In its opinion in a case called Villegas v. Cortesluna, the Supreme Court began its analysis of qualified immunity by “assuming that controlling Circuit precedent clearly establishes law” when it comes to overcoming qualified immunity in civil-rights cases. Controlling Circuit precedent includes all of the binding caselaw from the relevant federal circuit. In North Carolina, this would mean the U.S. Court of Appeals for the Fourth Circuit. Since the 1980s, plaintiffs in civil-rights lawsuits have turned to any caselaw they could find in hopes of summiting qualified immunity. Controlling Circuit precedent was the second-best thing you could possibly imagine to find. The only thing better is Supreme Court caselaw directly on point.

The fact that the Supreme Court has now said it had to assume that controlling Circuit precedent—the second-best option—would be enough is remarkable. This necessarily implies that it might not be. And that means the only way a “right” meets the “clearly established” standard is if the Supreme Court says so. Put differently, without a Supreme Court decision on point, the cop is immune no matter what they did. If this ends up being the case, and the Supreme Court’s passing reference to it may well make it so, nine men and women will have created the most expansive immunity doctrine in history without earning even one American’s vote.

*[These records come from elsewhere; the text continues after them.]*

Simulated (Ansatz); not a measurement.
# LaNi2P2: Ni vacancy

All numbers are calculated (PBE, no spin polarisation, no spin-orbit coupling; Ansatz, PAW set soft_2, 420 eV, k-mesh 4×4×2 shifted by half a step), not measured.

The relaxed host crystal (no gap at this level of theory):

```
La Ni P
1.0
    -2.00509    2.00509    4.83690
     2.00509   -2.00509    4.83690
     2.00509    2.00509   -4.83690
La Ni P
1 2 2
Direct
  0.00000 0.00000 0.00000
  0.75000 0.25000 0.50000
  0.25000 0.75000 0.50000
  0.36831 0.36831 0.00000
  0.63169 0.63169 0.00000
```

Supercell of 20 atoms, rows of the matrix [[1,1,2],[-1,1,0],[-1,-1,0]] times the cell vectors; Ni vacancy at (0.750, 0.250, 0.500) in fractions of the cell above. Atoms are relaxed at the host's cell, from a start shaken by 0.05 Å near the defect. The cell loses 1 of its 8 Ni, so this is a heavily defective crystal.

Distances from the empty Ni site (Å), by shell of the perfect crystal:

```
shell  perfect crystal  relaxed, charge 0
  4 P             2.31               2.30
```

The Supreme Court’s “hint” in Villegas v. Cortesluna is huge for law enforcement misconduct as well as misconduct by other government officials.

Steve Vladeck, the Charles Alan Wright Chair in Federal Courts at The University of Texas at Austin School of Law who recently testified before the Senate Committee on the Judiciary about the Supreme Court’s so-called “shadow docket,” aptly explained by the Supreme Court’s decision to casually drop this “hint” is so significant. “In one of its summary rulings this morning, #SCOTUS dropped a strong hint that *circuit* precedent may no longer be sufficient to provide ‘clearly established’ law,” he wrote. “That would be a *huge* barrier to damages suits against government officers who violate constitutional rights.”

This huge barrier wouldn’t just stand in the way of lawsuits against police officers either. As the Brennan Center for Justice has put it, “Qualified Immunity is the Scourge of Prison Reform” too. As the Brennan Center’s Andrew Cohen wrote early last year, even if Congress passes meaningful prison reform, “judges can ignore it by protecting those who make or allow prisons to be places of deplorable cruelty.” The Supreme Court’s latest hint on the issue qualified immunity makes it seem like they may well choose to do just that.